Took another crack at making a door today. This time around I focused on two things.
1.) Make the window smaller
2.) Use more normal mapping over geometry
Getting this setup in blender was much simpler this time around:
By avoiding details everything went by quicker in this stage. Only thing that took time was getting bevels right but really that’s like a 2 minute process. Once it was in substance I went crazy with some of the built-in normal modifiers. However it turned out much better than I expected.
I’m really digging the way the paint turned out, giving it that worn future painted feel. That being said the screws should probably have more wear on them, which I attempted to do but didn’t figure out how to add a mask paint layer until mid-writing this post.

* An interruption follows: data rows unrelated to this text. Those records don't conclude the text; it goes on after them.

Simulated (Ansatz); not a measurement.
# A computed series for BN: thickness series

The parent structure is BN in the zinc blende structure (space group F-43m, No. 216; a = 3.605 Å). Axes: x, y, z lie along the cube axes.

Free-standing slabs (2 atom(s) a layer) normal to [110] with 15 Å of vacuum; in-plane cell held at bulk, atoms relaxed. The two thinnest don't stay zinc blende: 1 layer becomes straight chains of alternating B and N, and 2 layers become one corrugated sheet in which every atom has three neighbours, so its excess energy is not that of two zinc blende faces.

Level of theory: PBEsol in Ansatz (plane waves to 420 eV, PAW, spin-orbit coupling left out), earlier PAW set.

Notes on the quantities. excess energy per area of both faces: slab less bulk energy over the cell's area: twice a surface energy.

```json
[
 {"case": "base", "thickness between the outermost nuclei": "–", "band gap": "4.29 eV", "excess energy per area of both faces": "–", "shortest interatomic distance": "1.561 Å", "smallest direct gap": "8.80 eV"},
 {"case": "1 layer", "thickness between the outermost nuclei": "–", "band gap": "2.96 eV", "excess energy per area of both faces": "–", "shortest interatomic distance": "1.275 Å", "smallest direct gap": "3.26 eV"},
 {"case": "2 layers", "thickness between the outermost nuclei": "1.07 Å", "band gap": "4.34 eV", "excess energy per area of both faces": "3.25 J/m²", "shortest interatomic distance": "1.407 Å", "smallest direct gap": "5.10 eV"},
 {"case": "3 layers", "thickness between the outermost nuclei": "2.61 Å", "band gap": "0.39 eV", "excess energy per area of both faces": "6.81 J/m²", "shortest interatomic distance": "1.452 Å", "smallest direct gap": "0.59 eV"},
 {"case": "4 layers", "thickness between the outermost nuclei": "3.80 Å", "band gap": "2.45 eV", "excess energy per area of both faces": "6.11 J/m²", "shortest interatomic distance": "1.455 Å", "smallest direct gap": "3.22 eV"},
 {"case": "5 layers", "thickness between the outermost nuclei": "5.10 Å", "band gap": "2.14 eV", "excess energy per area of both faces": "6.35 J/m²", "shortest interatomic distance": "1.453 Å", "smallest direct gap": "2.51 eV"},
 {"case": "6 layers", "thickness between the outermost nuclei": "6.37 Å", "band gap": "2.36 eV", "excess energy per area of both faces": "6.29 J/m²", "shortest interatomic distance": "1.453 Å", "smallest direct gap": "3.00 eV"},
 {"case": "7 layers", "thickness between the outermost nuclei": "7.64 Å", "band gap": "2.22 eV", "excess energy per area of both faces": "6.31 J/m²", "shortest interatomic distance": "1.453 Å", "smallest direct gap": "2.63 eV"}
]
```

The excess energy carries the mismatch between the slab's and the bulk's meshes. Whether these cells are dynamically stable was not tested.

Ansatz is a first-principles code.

Only issue right now is that the door feels barren and the handle seems out of place. I’m thinking I’ll try pulling it into unreal and adding decals dynamically (probably something like children’s drawings, posters, etc.). However that handle is a straight up eyesore. Also you can see the borders of the brush I used around the window:
I can go back and touch it up if I think it looks alright in unreal.
A month or two ago I ran a cyberpunk RED campaign that I wrote myself. Over the past month or so I wanted to see if I could get my idea of the map into unreal engine 5.
From the game I had 3 critical areas: The sewer, the night club and the apartment building. The goal for players was to head into the apartment building to find an npc that stole from the fixer that setup the job.
I also used twine to setup the story and prep for branching paths for the players. When I work on chapter 2 I’ll do a post on my process there (Also getting the data here pulled into unreal would be cool).
Greyboxing in unreal is pretty simple but like everything else more effort in == more quality out (when operating below the 80% mark like everything I do).
Here’s the working version:
Not great, but hey it’s a start. I put in lighting before adding any light source models just to make sure I don’t make any huge errors in geometry. Then I took a mixmo model and had them as npc placeholders across the map. That weird road texture is actually made procedural in blender (which I think is more of a admission of guilt rather than a flex).
The first thing I wanted to make look kinda nice are the doors. I had a few mock ups before the doors in there now but I’m honestly not too much of a fan. The front doors to the apartment just straight crap rn, the texturing was a rush job and the doors themselves are kinda silly.
The double doors will be the player’s entry to the map so I think I’ll need special attention with those. However the interior doors seemed more manageable. I’ve gone through three iterations of interior doors:
Iteration 1:
I swore I had a first iteration here but I definitely saved over the first iteration with the 2nd iteration. If blender had a better style of source control (I could use git lfs but comeon) this could fix this issue. Future hopes is that blender gets a good internal usage of git/svn whatever so when I hit “save” it keeps a revision list like fusion 360.
Iteration 2:
This door was very rushed, you can see the scale is all off in the xy, the door is just a magic square the moves left to right. No indication of how the door works. Functionally this was nice for getting door sizes right but the greybox of the door has no shadowing so it’s actually really hard to see the window edge in bright light. The textures here I just spun up in unreal quickly and aren’t worth showing.
Iteration 3:
With iteration 3 I went hard into the “make sure someone could guess how this worked” which backfired imo.
You can see this huge bulge in the back where I thought the majority of mechanics would be held. On the front there’s a smaller budge which I think has the whole engineering method of “Oh shit we need more room” built into it. I took this door and threw it into substance to add some details
Honestly not the worst thing. It looks pretty cool with this lighting, so I dumped it into unreal to take a look.
Wow that took a turn for the worst. I’m not 100% sure how this happened, but at the moment everything looks like a cartoon, rather than the nice shiny metal from substance.
My thought is that the material type I’m using is probably not the correct type. I’m using a simple opaque texture but I gotta feeling because I was messing with the glass pbr shading in substance there’s an unreal equivalent.
But regardless of the door shading/texturing the real problem starts to become more evident when you get in game:
That’s a stright up jarring door to come up to. It looks like the hull of a spaceship with a huge window, both of which make no sense combined together. You figure you would either have a thin door with a pretty window or just a solid hunk of metal. Plus the goal of this building is to make it look like a rundown-ed future apartment which is controlled by a drug dealing gang. Why would they have freaking bulkheads for each apartment?